Happy 95th Birthday to UCLA Basketball Coach John Wooden!
I grew up in Southern California during the 1960’s and 1970’s, a time of unbelievable sports team performance in the greater Los Angeles area.
Here was the lineup:
Los Angeles Rams under Coach George Allen and Chuck Knox. The Fearsome Foursome on defense. Dick Enberg was the announcer. They were consistently big regular season winners, winning at least 10 games per year (in a 14 game season) for 9 of the 12 years between 1967-1978 – and then falling apart in the post-season at Green Bay, Minnesota or Dallas.
Los Angeles Lakers with Elgin Baylor, Jerry West, Wilt Chamberlain, and Gail Goodrich. Chick Hearn was the announcer. They always won big, reaching the NBA Finals 9 times between 1962-1973. Once to the Finals, they lost 6 times to the dreaded Celtics and 2 times to the Knicks. Won the NBA Championship in 1972 in a year when they won a then record 33 games in a row. To be followed a decade later by Magic Johnson, Kareem Abdul-Jabbar, Coach Pat Riley and ShowTime when they played in another 9 Finals between 1980-91, winning NBA championships in 1980, 1982, 1985, 1987, and 1988.
Los Angeles Dodgers under Manager Walt Alston with Sandy Koufax, Maury Wills, Don Drysdale. Small ball offense, tight defense and awesome pitching. Later, in the 1970’s, the infield of Steve Garvey, Davey Lopes, Bill Russell, and Ron Cey. Won the World Series in 1959, 1963, and 1965; played and lost in 1966 and 1974. When they created the National League West, finished 1st or 2nd every year between 1970-74 except for one year. Alston had 19 winning seasons and 7 pennants in his 23 years as manager, winning 2,040 games – the 7th highest of all time. Vin Scully was the announcer.
USC football coached by John McKay with multiple Heisman Trophy winners like Mike Garrett, Charles White, Marcus Allen, and the infamous O. J., winning 4 national championships in 1962, 1967, 1972, and 1974 – with Coach John Robinson winning another one in 1978.
UCLA football coached by Tommy Prothro with Heisman Trophy winner Gary Beban.
Equally successful but less visible programs included USC baseball coached by Rod Dedeaux (11 national championships, including 7 between 1968-1978)and UCLA track coached by Jim Bush (5 national championships, coached 21 Olympians, and had an 88% meet winning percentage).
But, even with all those stars, UCLA basketball under Coach John Wooden stood out. Here are some stats:
UCLA’s basketball program has the international reputation of being No. 1. There is a major reason for that his name is John Robert Wooden, who announced his retirement after the 1974-75 season (his 27th campaign) as the Bruins’ head coach with the winningest record in all of the sport’s history…

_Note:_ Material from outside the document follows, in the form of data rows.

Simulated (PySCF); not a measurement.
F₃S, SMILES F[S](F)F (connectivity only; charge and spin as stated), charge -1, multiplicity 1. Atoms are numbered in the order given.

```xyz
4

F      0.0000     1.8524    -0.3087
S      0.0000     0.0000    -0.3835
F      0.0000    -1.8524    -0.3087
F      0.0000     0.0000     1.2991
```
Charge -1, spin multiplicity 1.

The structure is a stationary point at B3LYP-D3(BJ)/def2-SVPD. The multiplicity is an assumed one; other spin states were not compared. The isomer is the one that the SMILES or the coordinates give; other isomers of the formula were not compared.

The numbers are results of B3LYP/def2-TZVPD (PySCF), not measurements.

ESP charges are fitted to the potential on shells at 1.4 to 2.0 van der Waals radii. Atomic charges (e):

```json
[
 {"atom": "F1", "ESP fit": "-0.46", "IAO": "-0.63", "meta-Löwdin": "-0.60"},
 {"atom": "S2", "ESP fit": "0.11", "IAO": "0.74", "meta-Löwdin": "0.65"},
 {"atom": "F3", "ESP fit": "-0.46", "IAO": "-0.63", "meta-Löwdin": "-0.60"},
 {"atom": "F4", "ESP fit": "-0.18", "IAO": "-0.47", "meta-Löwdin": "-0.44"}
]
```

Wooden concluded his 40 years as a head coach that season and his 885-203 overall career win-loss record (a percentage of .813) is unequaled. A large part of that success was at UCLA. In 27 years as Bruin coach, his teams registered 620 wins, and only 147 losses while earning far more national honors than any other university.
Under Wooden, UCLA won an unprecedented 10 NCAA championships, including seven consecutive (1966-73). Included in the string is one of the most amazing win streaks in all of sports, 38 straight NCAA tournament victories.
In addition, there is the all-time NCAA consecutive winning-streak record of 88 games over four seasons, which included consecutive 30-0 seasons in 1971-72 and 1972-73. UCLA also won 149 of 151 games in Pauley Pavilion during his Bruin tenure.
John Wooden is the only coach to compile four undefeated seasons of 30-0 and his Bruin teams captured 19 conference championships (the record of which Wooden is most proud).
Coach Wooden is the first person to be inducted into the National Basketball Hall of Fame as both a player and coach…
Born in Martinsville, Indiana on October 14, 1910, Wooden attended high school there and won all-state prep honors in basketball three consecutive years, leading Martinsville High to the Indiana State title in 1927 and runner-up in 1926 and 1928.
At Purdue University, he won letters in basketball and baseball his freshman year and later earned All-American honors as a guard on the basketball team from 1930-32. He captained Purdue’s basketball teams of 1931 and 1932 and led the Boilermakers to two Big Ten titles and the 1932 national championship…
Yet, even with all that success, Wooden was about more than just winning basketball games. It was who he was as a man, too. Small things like his ritualistic affection for his wife at games, e.g., rolling up the program in his hands and then turning to look at her in the stands before every tipoff. Even more importantly, it was the values and life skills he taught his players – and the influence he had on many others who saw him in action from a distance.
Coach is celebrating his 95th birthday today. ESPN had a marvelous story today about John Wooden, the man and the coach. Also check out the Photo Gallery on the site with its 25 pictures and some wonderful comments about Wooden.
They broke the mold after making John Wooden. Coach is one-of-a-kind. God bless you John Wooden. You have truly made a difference in many peoples’ lives and that made you a hero we looked up to. Happy birthday!